One assumes that's the new reality that no-one was buying Windows handsets before Nokia, no-one is going to buy windows handsets after Nokia and no-one is buying Symbian handsets as Nokia have nailed it to the cross.
Nokia
A company destined to become just another chapter in a book on Marketing Blunders. A footnote in the Smartphone industry.
By the time the Nokia WP comes out the company will have gone from a market cap of $35bn to somewhere close to single digit billions. Wouldn't surprise me if they snapped up by Microsoft, or even one of the Taiwanese or Chinese outfits.
Elop has been nothing but a disaster for Nokia so far - it's true they were in trouble before, but all he's done is accelerate that. They may have been on a burning platform (if you believe that), but now they're under water and drowning.
Judging by this announcement it's clear the operators are not stocking Symbian any more - and who can blame them? It's difficult to see who will now be buying the 150mn Symbian devices Nokia believed it would be able to sell back in February, and since very few appear to be buying Windows Phone devices it's hard to imagine the slack will be taken up by consumers saving their pennies for once the Nokia WP hits the shelves. If they wanted a WP device they'd already have one. They don't, and a device from Nokia will make precious little difference.
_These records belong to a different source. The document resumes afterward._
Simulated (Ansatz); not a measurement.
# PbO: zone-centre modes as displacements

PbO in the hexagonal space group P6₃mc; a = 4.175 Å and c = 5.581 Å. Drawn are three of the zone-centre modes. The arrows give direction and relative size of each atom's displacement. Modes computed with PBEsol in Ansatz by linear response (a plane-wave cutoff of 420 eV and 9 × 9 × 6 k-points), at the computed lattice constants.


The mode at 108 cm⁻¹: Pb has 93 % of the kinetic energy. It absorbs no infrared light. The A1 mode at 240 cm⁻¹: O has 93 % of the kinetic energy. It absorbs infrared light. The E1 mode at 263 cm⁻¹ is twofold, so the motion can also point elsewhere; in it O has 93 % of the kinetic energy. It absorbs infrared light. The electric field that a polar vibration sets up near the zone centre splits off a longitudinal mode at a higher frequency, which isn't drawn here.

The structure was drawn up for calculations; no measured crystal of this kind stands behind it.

Nokia have only two choice: stick with Elop and hope that WP7 takes off before they run out of money, or ditch Elop along with his strategy and go back to basics of running your own platform which was orders of magnitude more popular than the one from Microsoft.
Either way Elop should be prosecuted for destroying shareholder value with his incompetence.
I wonder why?
He's already announced the end of Symbian, so why would people want to buy into a fading platform? Personally I think Symbian is getting better all the time - but Elop has tainted it with death, as soon as he opened his mouth....And he has bugger all else to sell, the idiot.